Kickstarter darling Ouya is now in the hands of Razer.
Ouya was first launched in 2012 with a monumental Kickstarter campaign. The company launched a micro-console that plays Android games on your TV. The company struggled to gain following. In North America, the console isn't very popular these days, but the Ouya did manage to pick up a following in China, where the consoles from Microsoft and Sony have been banned for years.
In April of this year, Fortune reported that Ouya was quietly shopping for a buyer and looking to unload quickly. The company had not been able to renegotiate the terms of venture debt that it had accepted from TriplePoint Capital and as a result had been forced to sell.
Razer makes its own Android-based console called Forge TV, so purchasing the catalog of over 1,000 apps and access to the developer network that Ouya has curated made a lot of sense. In June, Liliputing pointed out a page on Mesa Global's website that suggested Razer had indeed purchased Ouya. Mesa Global is the investment bank that was hired to manage the sale. That company has since also been purchased, and the website is no longer available.
Until today, all we had to go on were rumors and unofficial announcements. We had previously reached out to Razer, and the comment was essentially "no comment." The company declined to speak about the rumors, but today it was all confirmed.
Julie Uhrman, former CEO of Ouya, sent a Tweet to Razer stating she can't wait to see what it does with her former team. She went on to thank those who helped bring Ouya to reality and hinted that we'll see her again with a new project in the future. Soon after, Razer made its own confirmation, welcoming @playouya to the Razer family.
Ouya has deals with Chinese electronics makers to integrate the gaming capability directly into TVs sold in the Chinese market. Engadget earlier reported that Ouya also has a deal with Alibaba to bring the Ouya game library to Alibaba's YunOS for its set of boxes. These deals appeared to be part of the value of the company. For better or for worse, China has just lifted the 15-year-old ban on console hardware, according to the WSJ, paving the way for much competition on the Chinese market.

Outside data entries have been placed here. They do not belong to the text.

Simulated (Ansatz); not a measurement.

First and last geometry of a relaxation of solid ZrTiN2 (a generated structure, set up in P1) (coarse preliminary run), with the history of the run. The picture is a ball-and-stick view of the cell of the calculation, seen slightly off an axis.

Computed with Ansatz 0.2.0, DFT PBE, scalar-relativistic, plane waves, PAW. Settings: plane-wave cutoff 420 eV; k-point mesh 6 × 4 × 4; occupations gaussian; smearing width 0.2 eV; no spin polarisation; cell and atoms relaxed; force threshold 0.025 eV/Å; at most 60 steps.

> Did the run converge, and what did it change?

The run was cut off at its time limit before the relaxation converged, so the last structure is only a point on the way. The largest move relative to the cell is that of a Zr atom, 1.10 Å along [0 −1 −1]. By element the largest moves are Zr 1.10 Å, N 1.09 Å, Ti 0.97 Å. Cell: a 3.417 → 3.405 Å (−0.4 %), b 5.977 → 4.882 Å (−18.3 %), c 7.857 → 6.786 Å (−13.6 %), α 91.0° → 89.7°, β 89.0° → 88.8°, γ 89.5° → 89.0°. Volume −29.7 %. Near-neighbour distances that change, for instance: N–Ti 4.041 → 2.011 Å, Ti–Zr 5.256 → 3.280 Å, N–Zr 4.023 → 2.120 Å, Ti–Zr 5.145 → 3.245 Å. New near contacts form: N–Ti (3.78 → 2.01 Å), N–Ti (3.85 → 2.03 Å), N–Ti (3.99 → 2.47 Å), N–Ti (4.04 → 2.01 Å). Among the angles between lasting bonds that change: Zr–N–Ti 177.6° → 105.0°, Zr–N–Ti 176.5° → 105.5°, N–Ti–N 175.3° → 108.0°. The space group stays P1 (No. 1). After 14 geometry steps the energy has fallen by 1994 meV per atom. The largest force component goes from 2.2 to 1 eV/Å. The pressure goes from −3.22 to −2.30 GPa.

In another, apparently related development, Razer CEO Min-Liang Tan posted a job listing on Twitter for a Senior Mobile Software Engineer (Android) to "join Team Razer." (Here's the actual job posting if any intrepid Tom's Hardware readers are keen to apply.)
It's unclear at this time whether Razer will simply integrate Ouya's talent and IP into its existing Android micro-console efforts or if it will completely rethink its Forge TV product. We've reached out to the company for comment.
Update, 07/27/2015, 11:12am PDT: Razer has posted a press release on its website that reveals a few more details of the purchase. While no financial details have been released, Razer stated that it has acquired the software assets of Ouya and will not be using the hardware. Instead, Razer will be integrating Ouya's software platform into its existing Forge TV micro-console.
Existing owners of Ouya consoles will be invited to purchase a Forge TV console at a significant discount. All existing accounts, along with purchased software, will be transferred to Razer's Cortex TV platform in the near future. The Ouya store will eventually be rebranded as "Cortex for Android TV" and will become the storefront for Razer Forge TV games and content.